Researching and writing about puritan poet Anne Bradstreet

Sunday, June 3, 2012

What Happened to Roger Williams?

Roger Williams has undergone quite a transformation over the centuries:  from a purist who was too pure to worship in Massachusetts (which is how his neighbors saw him) to a backslidden Christian centuries ahead of his time, embracing post-modern liberal thought (which is how many of us see him).  I suppose it’s an understandable error; anyone in the 17th century who respected Indian cultures and championed freedom of conscience must have rejected the stern certitude of puritanism, right?

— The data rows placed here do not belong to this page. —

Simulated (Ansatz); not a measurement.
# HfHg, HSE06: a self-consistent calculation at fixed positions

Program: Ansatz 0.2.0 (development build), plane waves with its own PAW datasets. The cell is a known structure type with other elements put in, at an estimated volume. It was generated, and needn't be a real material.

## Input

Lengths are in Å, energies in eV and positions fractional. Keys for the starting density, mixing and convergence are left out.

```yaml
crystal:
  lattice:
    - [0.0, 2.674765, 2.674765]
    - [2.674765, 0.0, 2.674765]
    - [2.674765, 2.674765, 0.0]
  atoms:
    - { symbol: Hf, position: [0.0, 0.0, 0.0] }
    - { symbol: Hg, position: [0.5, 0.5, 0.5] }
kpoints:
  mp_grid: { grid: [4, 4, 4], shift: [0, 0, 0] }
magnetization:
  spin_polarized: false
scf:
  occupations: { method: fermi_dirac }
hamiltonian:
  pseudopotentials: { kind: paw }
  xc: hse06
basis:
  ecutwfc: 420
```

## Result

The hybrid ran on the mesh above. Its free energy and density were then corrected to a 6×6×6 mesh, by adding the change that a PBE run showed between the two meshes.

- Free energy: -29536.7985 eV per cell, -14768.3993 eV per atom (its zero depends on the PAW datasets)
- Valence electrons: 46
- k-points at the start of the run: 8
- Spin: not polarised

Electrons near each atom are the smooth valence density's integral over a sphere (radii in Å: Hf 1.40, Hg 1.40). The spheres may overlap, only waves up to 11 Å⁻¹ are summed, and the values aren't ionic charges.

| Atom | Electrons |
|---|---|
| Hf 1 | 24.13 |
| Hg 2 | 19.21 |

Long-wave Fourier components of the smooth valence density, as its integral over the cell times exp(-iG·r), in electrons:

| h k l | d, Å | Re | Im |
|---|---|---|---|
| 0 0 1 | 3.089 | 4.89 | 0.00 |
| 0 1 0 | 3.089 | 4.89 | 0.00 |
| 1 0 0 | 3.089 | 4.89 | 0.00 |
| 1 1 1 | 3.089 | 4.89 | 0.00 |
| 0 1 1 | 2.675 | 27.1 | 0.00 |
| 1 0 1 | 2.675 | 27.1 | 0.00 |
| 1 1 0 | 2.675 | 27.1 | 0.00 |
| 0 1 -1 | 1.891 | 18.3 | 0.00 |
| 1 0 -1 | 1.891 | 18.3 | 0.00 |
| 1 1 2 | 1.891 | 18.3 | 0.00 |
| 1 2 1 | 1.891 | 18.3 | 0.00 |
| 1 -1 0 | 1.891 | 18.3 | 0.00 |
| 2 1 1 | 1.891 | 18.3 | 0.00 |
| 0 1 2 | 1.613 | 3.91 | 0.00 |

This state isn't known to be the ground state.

“The Bloody Tenent”, Williams’ attack on
religious persecution.
Turns out Williams was a thorough-going puritan, even a quite conservative puritan.  I’m reading this book that rightly charts his intellectual sources to be Reformed theology -- the same theology that his persecutors were working off of.  But Williams interpreted certain biblical concepts (most notably, the implications of the incarnation) in different ways and so came to very different conclusions.  So while the likes of John Cotton said that the incarnation implied that God wished to build society infused with Christian values (and from there justified mandatory church attendance), Williams argued that the incarnation implied that the Church was only spiritual and had no business forcing itself on the unwilling individual.

But Williams went further.  Once he got to Rhode Island, he formed (or helped to form) a Baptist church, which was more in line with his theology.  But he left that church as well.  Ultimately, he decided that no church currently in the world was a “true” church, and in fact that a "true" church in his time was not possible.  Reason?  The apostolic succession -- that is, the line of spiritually anointed leaders, from Christ to Peter and on down -- was broken in the Middle Ages.  Those whom Jesus had commissioned to be the church leaders and church planters had now vanished from the earth.  One could only wait until Christ returned to restart the apostolic succession before true churches would be possible again.

Huh.  Now I’ve heard wacky theology in my time, and I’ve found that the first question to ask is, what does the Wacky Theologian get out of it?  Does it justify something that s/he wants, like more power or more sex or what have you?  Or did something happen to that innovative thinker, something painful perhaps, and now a concept in her faith is difficult to live with, and so is discarded or reshaped so that it could be defanged?

What was it that made Williams reject organized religion (while remaining a thorough-going Calvinist), even when he could form his church to be anything he pleased?

How about his other beliefs?  What happened to Roger Williams that brought him to believe that Sunday worship was a sacrament meant only for true believing Christians, and that the presence of nonbelievers polluted it?  What pushed him toward the unheard-of opinion that Indians had rights to all the land in America?  Why was he willing to take a stand, to risk all and lose all, on those particular issues?

What happened to Roger Williams?  What events or series of events opened him up to considering his beliefs through such a different lens?  What opened his mind or wounded his heart, that made him bury his face in his hands, maybe, that day alone in the house, unable to handle the implications of  . . . and then his head came up, and he reached for his Bible . . . how did that verse read, exactly?  Could it mean -- that?

What happened to Roger Williams?

And was there a woman involved?

OK, sorry about that last one.  I’m sure that whatever happened to Williams was more than just love gone sour.  But we don’t know what happened to Roger Williams.  Yet surely there is a story there, and maybe a pretty interesting one, the story of this thing, this event, that  shoved his thinking in novel directions and kept it there for the rest of his life.

Perhaps some intrepid novelist will come around and offer a creative suggestion. I’ve got I, Roger Williams in the queue to read this summer -- I’ve no idea what that author’s take on Williams is.  I’m hoping that s/he will weave me a story that will showcase the many facets of Roger Williams and offer a plausible (and entertaining!) plot line for how he became who he was.